Wednesday, Nov. 8, 2006 | San Diego County voters rejected the Miramar ballot proposal Tuesday, bringing an unceremonious end to the airport authority’s three-year-long site search while affirming the military’s political power and presence in San Diego.
Supporters of the San Diego County Regional Airport Authority conceded defeat early, soon after absentee ballots showed them trailing 62 percent to 37 percent. By 1 a.m., with nearly 70 percent of the county’s precincts reporting, the 25-point margin was holding steady.
The concession marked the conclusion of a $17 million process intended to definitively resolve questions about Lindbergh Field’s capacity to handle future growth. And it left Miramar proponents and opponents asking the same question: What next?
“I think that the voters of San Diego County have sent a very strong message to the airport authority that Miramar is not the answer,” said retired Rear Adm. Bruce Boland, who led the opposition. “They haven’t said we don’t need another airport, but that Miramar is not the answer.”
The decision not to press military officials to make room for an international airport at Marine Corps Air Station Miramar turns attention to Lindbergh Field improvements – a terminal and parking lot expansion is under development – while also putting the spotlight on the airport authority’s future. The conclusion of the site-selection process, which the airport authority was required by law to complete, left the young government agency with few political allies. State Sen. Christine Kehoe, D-San Diego, is considering legislation that would reorganize or otherwise alter the authority’s structure.
“What I’m afraid of is that we may have missed an opportunity to resolve this issue of where the airport is going to be once and for all,” said Art Castanares, who helped craft the legislation creating the authority. “Instead we may have another two or five or 10 years of moving it from one agency to another and more half-hearted attempts to fix Lindbergh.”
At its inception, the debate appeared as if it would be based around San Diego’s long-term economic health. Instead, it became more of a battle between airport officials and the military – with the military winning out.
If nothing else, the airport authority’s lengthy search revealed that the region must either cope with future constraint problems at Lindbergh – and their projected economic impacts – or find a way to build a civilian airport at Miramar, said John Chalker, a leader of the Coalition to Preserve the Economy, a pro-Miramar political action committee.
“The airport authority has to focus on an expansion of Lindbergh Field,” Chalker said, “and wait and see what the future brings us.”
Across the county Tuesday, voters cited a host of reasons for roundly rejecting the airport measure. But the deciding votes – those not motivated by proximity to either airport site – came down overwhelmingly in favor of the Marine Corps, a sympathetic entity in a nation at war and a region with strong economic ties to the defense industry.
Look to a rural fire station in Jamul, closer to Mexico than to Miramar or Lindbergh. Some late-day voters there hadn’t followed the daily developments of the authority’s site-selection program. Some thought the Unified Port of San Diego was leading the search. Regardless of jargon-laden details – noise patterns, accident potential zones, gross regional product and plans for a stealthy F-35 – they just thought the ballot proposal was a bad idea.

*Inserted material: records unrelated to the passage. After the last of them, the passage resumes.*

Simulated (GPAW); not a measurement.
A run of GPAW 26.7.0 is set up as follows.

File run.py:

There was Sandy Wood, leaning against the back of a white pickup, talking about the military’s importance. She had voted no to a similar measure in 1994, and said voting no again was an easy decision.
“We did this before,” she said. “If [the military is] not going to give up the property, they’re not going to give up the property. You can’t have a free country without somebody protecting it. If the military says no, it’s not going to matter.”
There was Paul Sawyer, walking to his truck, blue baseball cap perched atop his graying hair. Voted no in 1994, he said, and voted no again on Tuesday. Why?
“That’s a Marine Corps base,” he said. “I want to see it stay that way.”
And what of the authority’s projections about Lindbergh Field hitting capacity? The studies showing the region could lose billions if a new airport isn’t built?
“Baloney,” Sawyer said.
Other voters fell along more predictable lines. With commercial jets roaring overhead in Point Loma, several voters said moving the airport to Miramar was the right thing to do. But some said they weren’t sure whether their votes would have any effect on an issue that’s bounced around San Diego for 50 years.
Ronnie Friedman-Barone, who lives in Point Loma at Liberty Station, said her vote for the Miramar proposal was a vote for peace.
“One of the reasons I’d really like to see it at Miramar, I’d love to see us be nation that eliminates war,” the 60-year-old Queens native said. “I’d love to see war go away.”
Then there was Susan Crowder, who lives and works in Point Loma. She voted for a Miramar airport in 1994 and did again Tuesday.
“It just makes sense,” she said. “There’s no room to expand over here.”
And if Lindbergh Field were expanded, Crowder said, she fears it would mean more airplanes flying over the house where she has lived the last two years.
In Tierrasanta, voters echoed similar concerns: Noise, quality of life. The difference: Point Lomans knew about the airport when they decided to live there, some said.
“I sure don’t want it at Miramar,” said Marsha Dolainski, a Clairemont resident and special education teacher at Tierrasanta Elementary. “Every time I fly out of Lindbergh it’s not crowded, except at Thanksgiving and Christmas.”
The vote was the county’s second try at acquiring the Marine Corps base. The first succeeded, winning 52 percent of the county’s vote. But that vote, led by San Diego hotelier Doug Manchester, happened in a different political and economic environment.
Back then, San Diego’s economy was weaker. The region’s post-recession unemployment levels hovered above 6 percent as voters went to the polls. Today, they’re just below 4 percent, according to the Bureau of Labor Statistics.
And the 1994 Miramar opposition struggled to compete with the political will and campaign funding that Manchester generated, said Steve Erie, a political science professor at University of California, San Diego.
Erie says 1994 was the best-case scenario for a Miramar move. Proponents had political momentum. They were facing a tangible problem: regional unemployment. And a round of Pentagon base closures was approaching.
“That’s the perfect storm for getting a new airport,” Erie says, “and you could only get 52 percent.”
Boland, the No on Prop A leader, said the two ballot measures had different intents. The 1994 vote asked whether the base should be used if the Marines left. Tuesday’s vote suggested the Marines should be persuaded to leave, he said.
“It’s a totally different situation,” Boland said.